Programming a chip is hard, but RTOS solves many of the major issues on embedded systems.
By: Zhu Tianlong | Opensource.com.
In general computing, an operating system is software that provides a computer’s basic functions. It ensures that a computer detects and responds to peripherals (like keyboards, screens, mobile devices, printers, and so on), and it manages memory and drive space.
Even though modern operating systems make it seem that multiple programs are running at the same time, a CPU core can run only a single thread at a time. Each task is executed so quickly and in such rapid succession that the result appears to be massive multi-tasking. This is managed by a subroutine called a scheduler.
Operating systems, usually, are for computers. The OS is installed to your hard drive, and manages the computer’s tasks.
I discovered embedded software in 2008, when I was a student learning about programming on an MCS-51 chip. Because I was majoring in computer science, all the programs I was doing in other courses were executed on a PC. But programming on a chip was a completely different experience. For the first time, I saw my programs running on a bare-metal board, and I can still remember the excitement when my first cycling lamp program ran successfully.
The excitement was relatively short-lived, though. The more bare-metal programs I wrote, the more issues I encountered. I wasn’t alone in this frustration. Programming a chip directly is hard, and there are good reasons PCs use an operating system. Unfortunately, computer chips (an embedded system) don’t normally have an OS. They’re “hard coded” with code with no OS to help manage how the code gets executed.

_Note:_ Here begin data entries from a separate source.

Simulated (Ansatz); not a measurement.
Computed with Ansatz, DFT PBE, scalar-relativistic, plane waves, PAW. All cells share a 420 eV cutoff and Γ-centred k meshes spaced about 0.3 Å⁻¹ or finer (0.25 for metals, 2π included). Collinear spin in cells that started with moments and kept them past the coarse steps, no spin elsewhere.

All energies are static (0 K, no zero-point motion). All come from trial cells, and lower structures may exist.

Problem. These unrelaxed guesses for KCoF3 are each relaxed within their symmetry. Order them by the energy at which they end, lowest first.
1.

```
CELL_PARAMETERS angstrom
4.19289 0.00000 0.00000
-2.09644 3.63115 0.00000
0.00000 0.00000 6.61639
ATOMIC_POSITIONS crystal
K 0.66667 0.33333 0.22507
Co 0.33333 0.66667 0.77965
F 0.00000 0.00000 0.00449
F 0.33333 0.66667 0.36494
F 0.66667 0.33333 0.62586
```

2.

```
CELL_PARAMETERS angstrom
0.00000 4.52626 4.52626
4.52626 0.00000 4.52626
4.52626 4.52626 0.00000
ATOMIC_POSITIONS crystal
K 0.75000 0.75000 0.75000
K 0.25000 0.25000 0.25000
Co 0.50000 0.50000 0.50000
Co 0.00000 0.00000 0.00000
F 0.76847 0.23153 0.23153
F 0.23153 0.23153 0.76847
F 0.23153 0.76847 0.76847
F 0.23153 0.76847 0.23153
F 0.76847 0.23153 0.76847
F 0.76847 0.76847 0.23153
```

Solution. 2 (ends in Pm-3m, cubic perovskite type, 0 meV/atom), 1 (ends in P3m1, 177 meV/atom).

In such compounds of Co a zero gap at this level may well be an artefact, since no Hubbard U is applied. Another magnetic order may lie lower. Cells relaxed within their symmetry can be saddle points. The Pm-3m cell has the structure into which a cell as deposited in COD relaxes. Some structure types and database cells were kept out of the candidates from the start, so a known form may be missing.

Here are the problems you might encounter when hard coding a computer chip:
You don’t have daemons on a chip to manage execution. For bare-metal programs, there is inevitably a huge while (1)
loop that contains almost all the transaction logic of the whole project. Each transaction invokes one or more delay functions. These are executed serially when the CPU is running a delay function. There’s nothing to preempt an unnecessary delay, so the transaction reset has to wait. As a result, much of the CPU time is wasted on empty loops, which is bad for concurrency.